Never have I ever taken an education class, but from the sound of it, I wouldn't like it. It's all "This is the best way to teach a student," "These are the rules," "You must teach to this test," "I am big and administrative and will frighten you with the threat of withholding tenure!" Sounds miserable, particularly since the professors teaching education have generally been absent from elementary and secondary education for a while.
Anyhow.
I'm playing with an English teacher at the moment - for a story, not in real life - and I realized that the way I prepare presentations, or imagine teaching (which, yes, I do sometimes) is by practicing the story of the event before it happens. I simply imagine all the things that could go right, try them out and then add all the things that could go wrong and see how imaginary me would cope. Sometimes I can't cope; sometimes I come out super human. In writing this character, though, I realized that the act of writing out a scene taking place in a classroom is one of the better ways to practice teaching when you can't get into a classroom yourself. The teacher doesn't have to be you, they can be bold where you are terrified, gentile where you would want to smack a student upside the head, and suffer while you calmly write them into a disaster.

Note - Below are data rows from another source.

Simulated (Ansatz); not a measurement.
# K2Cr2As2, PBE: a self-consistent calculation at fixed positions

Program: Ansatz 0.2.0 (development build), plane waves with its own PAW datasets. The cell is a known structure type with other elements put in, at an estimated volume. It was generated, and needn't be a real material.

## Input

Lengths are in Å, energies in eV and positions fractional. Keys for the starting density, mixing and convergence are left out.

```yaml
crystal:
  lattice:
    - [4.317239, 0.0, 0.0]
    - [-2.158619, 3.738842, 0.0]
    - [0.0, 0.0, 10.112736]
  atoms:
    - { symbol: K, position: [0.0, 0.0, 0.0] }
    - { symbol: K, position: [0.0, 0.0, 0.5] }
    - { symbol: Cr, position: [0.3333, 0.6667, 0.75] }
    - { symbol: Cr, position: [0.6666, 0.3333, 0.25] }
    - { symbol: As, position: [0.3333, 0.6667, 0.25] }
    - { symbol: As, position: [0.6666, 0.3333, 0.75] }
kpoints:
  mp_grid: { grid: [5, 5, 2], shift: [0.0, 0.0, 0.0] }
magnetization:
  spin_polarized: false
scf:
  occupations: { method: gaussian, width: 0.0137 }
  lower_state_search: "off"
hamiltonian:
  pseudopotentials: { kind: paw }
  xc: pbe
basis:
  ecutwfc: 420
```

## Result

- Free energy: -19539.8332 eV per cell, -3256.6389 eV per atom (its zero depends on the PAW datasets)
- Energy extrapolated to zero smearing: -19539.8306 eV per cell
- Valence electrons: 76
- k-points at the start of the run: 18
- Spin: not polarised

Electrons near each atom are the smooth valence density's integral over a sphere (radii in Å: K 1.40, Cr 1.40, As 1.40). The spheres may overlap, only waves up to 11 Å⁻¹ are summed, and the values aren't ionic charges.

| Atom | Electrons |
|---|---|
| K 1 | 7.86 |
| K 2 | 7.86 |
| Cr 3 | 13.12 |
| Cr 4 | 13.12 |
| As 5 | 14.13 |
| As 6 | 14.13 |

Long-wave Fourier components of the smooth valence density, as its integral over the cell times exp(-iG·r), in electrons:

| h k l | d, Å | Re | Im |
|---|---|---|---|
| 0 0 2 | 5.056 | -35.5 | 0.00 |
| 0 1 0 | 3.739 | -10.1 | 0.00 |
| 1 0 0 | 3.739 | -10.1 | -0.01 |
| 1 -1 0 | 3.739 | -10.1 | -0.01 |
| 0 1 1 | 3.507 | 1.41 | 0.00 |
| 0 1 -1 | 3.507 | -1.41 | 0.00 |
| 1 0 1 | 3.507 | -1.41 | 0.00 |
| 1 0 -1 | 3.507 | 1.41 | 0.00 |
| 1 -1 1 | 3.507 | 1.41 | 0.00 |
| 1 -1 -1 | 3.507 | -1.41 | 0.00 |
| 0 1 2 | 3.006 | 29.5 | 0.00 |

To make my character make sense, I decided I needed to actually spend some time with some of the texts I wanted him to discuss, makes sense, no? And while I flipped through a few books of poetry, I jotted down potential assignments he could give his students, my other characters, based on those poems. Essentially, I began designing a whole unit on poetry. But writing these scenes requires more than just coming up with fun lesson plans. If I want the content of the classroom to bear on the rest of the story, I also have to write out student responses! I have to DO my own assignments! Which seems right to me; I will soon find out if they are terrible or not simply in the enactment. Perhaps they do this in education classes, but I have yet to hear of an Education major being required to complete the assignments they themselves design.
Maybe it is the perpetual English major in me that is excited to generate and do homework for the sake of a more realistic story, but I think I've stumbled upon something fun, challenging, and helpful here.
Poetry, apparently you inspire me. Who knew.